In a part of the Jewish cemetery – previously devastated by Nazis who had used
tombstones for a hard-core layer in road-construction – a communal dumping
ground had been located.
The very beginnings of improvement lie in the informal relations between a local
representative and a Jewish emigrant, who came to the town in the 1970s on a
quasi-legal basis (at that time, Poland did not have diplomatic relations with
the state of Israel due to the conflict in the Middle East) and noted the
destroyed cemetery. Just after the transition had begun, the representative
started to act for the betterment of mutual relations between the town’s
authorities and emigrants.
At the moment, there are two main official agents concerned with these
relations. The first is the Polish self-government at the town level. The other
is Związek Ziomkowstwa
Hrubieszowskiego [Association of
Hrubieszów Compatriots]. The Association’s representatives live in
Israel, but there are also members from other countries. They are involved in
various activities, such as: organising each year Dni Pamięci
[Days of Memory], funding scholarships for high school students from the
Israeli city Holon to visit Hrubieszów (in return, the students organise
commemorative meetings devoted to the Holocaust and Hrubieszów), or editing a
periodical entitled "Nasze Korzenie" ["Our
Roots"].
In 1989 the first official trip of the Association’s representatives was made
to the town. At that time, the cemetery’s grounds were cleaned up, ploughed
and fenced. An agreement was signed with the town’s authorities - who are
formally the owners of the grounds - to take care of the cemetery. The
Association contributes a sum of money annually, but it is mainly the town who
is in charge of the place (cleaning, keeping order, etc.).
In 1990, a private sponsor, a Jewish compatriot from Munich, funded a marble
obelisk to be placed at the cemetery. The inscription in three languages
(Hebrew, English, and Polish) on the monument reads In the Memory of the
Holocaust Victims 1939-1945. The unveiling of the monument became the
occasion of a meeting of Hrubieszów Jews from the whole world, accompanied by a
Jewish prayer and psalmodies performed by an Israeli cantor. On the Polish side,
there were the town and "voivodship" authorities, priests, local
citizens (among them two persons recognised by the Yad-Vashem Institute), and
the media. In 1991, a Polish local representative paid a visit to Israel.
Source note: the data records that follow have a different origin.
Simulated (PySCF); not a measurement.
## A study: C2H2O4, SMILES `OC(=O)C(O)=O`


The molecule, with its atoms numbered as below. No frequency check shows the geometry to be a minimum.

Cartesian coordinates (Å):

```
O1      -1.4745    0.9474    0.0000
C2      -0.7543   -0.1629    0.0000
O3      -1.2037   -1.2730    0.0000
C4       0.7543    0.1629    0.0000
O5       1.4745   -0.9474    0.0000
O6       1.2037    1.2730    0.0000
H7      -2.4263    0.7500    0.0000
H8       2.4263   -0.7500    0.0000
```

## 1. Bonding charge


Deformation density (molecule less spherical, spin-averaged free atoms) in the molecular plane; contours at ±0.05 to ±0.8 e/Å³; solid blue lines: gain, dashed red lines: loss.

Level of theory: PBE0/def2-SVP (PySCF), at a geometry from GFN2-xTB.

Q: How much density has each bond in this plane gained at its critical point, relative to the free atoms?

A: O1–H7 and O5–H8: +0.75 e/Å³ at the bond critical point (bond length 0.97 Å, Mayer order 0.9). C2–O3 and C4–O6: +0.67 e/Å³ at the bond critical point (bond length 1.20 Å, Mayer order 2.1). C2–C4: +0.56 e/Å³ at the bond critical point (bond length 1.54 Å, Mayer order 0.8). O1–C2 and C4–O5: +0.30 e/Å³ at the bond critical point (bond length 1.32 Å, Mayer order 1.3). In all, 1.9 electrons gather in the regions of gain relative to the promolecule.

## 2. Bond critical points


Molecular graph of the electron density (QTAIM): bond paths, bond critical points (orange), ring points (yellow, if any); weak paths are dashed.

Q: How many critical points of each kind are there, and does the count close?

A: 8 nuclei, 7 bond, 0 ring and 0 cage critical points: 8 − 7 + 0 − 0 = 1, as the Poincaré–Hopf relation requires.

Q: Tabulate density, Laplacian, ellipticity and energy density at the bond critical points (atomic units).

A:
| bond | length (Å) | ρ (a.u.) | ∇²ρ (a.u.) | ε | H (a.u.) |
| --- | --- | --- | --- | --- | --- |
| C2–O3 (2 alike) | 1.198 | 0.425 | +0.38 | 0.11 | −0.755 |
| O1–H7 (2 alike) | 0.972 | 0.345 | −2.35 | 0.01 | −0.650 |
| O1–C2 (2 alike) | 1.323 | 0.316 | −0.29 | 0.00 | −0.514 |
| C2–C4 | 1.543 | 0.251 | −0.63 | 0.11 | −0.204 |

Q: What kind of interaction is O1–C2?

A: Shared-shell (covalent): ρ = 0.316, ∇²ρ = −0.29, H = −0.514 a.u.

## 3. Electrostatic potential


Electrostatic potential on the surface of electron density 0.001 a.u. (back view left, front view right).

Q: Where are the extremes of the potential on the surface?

In the following years, an agreement was made to build another monument - Ściana
Pamięci [The Wall of Memory] - in
the cemetery’s grounds. The monument was planned to commemorate 500 hundred
years of Jewish existence in Hrubieszów, and its tragic end in 1942, when the
Jewish ghetto was liquidated by the Nazis. Among the sponsors there were the
town’s self-government, the "voivodship" authorities, and the
Association. The resources of the Association came from its members’ voluntary
contributions.
The design was done by an Israeli architect born in Hrubieszów, while the
details were worked out by a Polish artist also born in the town. The monument
was built by a private enterprise (Przedsiębiorstwo
Budownictwa Rolniczego).
The Wall is made from fragments of 110 Jewish tombstones recovered in Hrubieszów
and its neighbourhood (some of them were found in the streets, some in people’s
houses). The oldest stones have high historical value as they come from the 17th
century. Those recovered tombstones that were not used to build the monument,
were buried at the cemetery.
In July 1997, the monument was solemnly unveiled. From the Jewish side there was
a representation of three generations of Jews from Israel, Canada, Germany, and
the USA (the compatriots and their descendants). The representation of the
Polish side was similar to that at the 1990 ceremony. Among other official
orations, the letter from the president of World Federation of Polish Jews
was read in which the president considered the policy of the town’s
self-government to be a model to other communal governments in Poland. After the
event, the Association edited a special publication in Israel in the Polish
language, devoted to the monument’s unveiling.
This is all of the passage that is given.